The substance could be used as a coating on pavements or buildings to eliminate many forms of air pollution
Spotted: Scientists at the University of Cambridge, working in collaboration with the Italcementi HeidelbergCement Group and other partners, have developed a substance that can absorb pollution. In the future, the substance could be used as a coating on pavements or buildings to eliminate many forms of air pollution.
The new substance is a composite made of graphene and titania nanoparticles. Titania is a photocatalyst, meaning that when it is exposed to sunlight, it alters harmful nitrogen oxides and other volatile organic compounds, changing them into inert or harmless products. The researchers discovered that adding graphene, a two-dimensional form of carbon, to titania, produces a material with more powerful ‘photodegradation’ properties than titania alone.
The researchers found that when the substance is mixed in with concrete pavement or applied to the walls of buildings, it converts airborne pollutants into harmless products which are then washed away by rain or wind. They can also be cleaned off the buildings manually.

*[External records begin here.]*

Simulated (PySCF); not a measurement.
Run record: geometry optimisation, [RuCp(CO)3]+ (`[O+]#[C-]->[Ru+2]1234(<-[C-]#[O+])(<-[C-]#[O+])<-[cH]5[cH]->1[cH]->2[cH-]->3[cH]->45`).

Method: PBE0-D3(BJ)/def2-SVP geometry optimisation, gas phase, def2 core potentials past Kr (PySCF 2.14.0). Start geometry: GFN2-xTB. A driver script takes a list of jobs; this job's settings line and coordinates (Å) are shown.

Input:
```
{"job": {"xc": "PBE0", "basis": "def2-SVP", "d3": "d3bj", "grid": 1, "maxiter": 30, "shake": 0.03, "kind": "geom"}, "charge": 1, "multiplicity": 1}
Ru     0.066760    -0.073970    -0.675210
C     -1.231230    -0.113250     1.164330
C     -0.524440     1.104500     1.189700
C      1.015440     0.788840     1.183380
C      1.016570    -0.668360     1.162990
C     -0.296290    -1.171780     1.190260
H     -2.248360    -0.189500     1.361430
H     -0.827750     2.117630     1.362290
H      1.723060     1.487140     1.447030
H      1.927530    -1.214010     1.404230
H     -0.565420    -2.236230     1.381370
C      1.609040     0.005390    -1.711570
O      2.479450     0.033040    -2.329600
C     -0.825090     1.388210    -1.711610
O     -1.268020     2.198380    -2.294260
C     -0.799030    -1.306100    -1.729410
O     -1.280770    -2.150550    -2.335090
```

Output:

According to researcher Marco Goisis, “Coupling graphene to titania gave us excellent results in powder form – and it could be applied to different materials, of which concrete is a good example for the widespread use, helping us to achieve a healthier environment. It is low-maintenance and environmentally friendly, as it just requires the sun’s energy and no other input.”
This is not the only product we have come across recently that uses graphene. We have recently covered several products that use graphene to improve thermal conductivity. These include a thermal invisibility cloak and a highly-conductive graphene-based paint that can help lower electricity bills.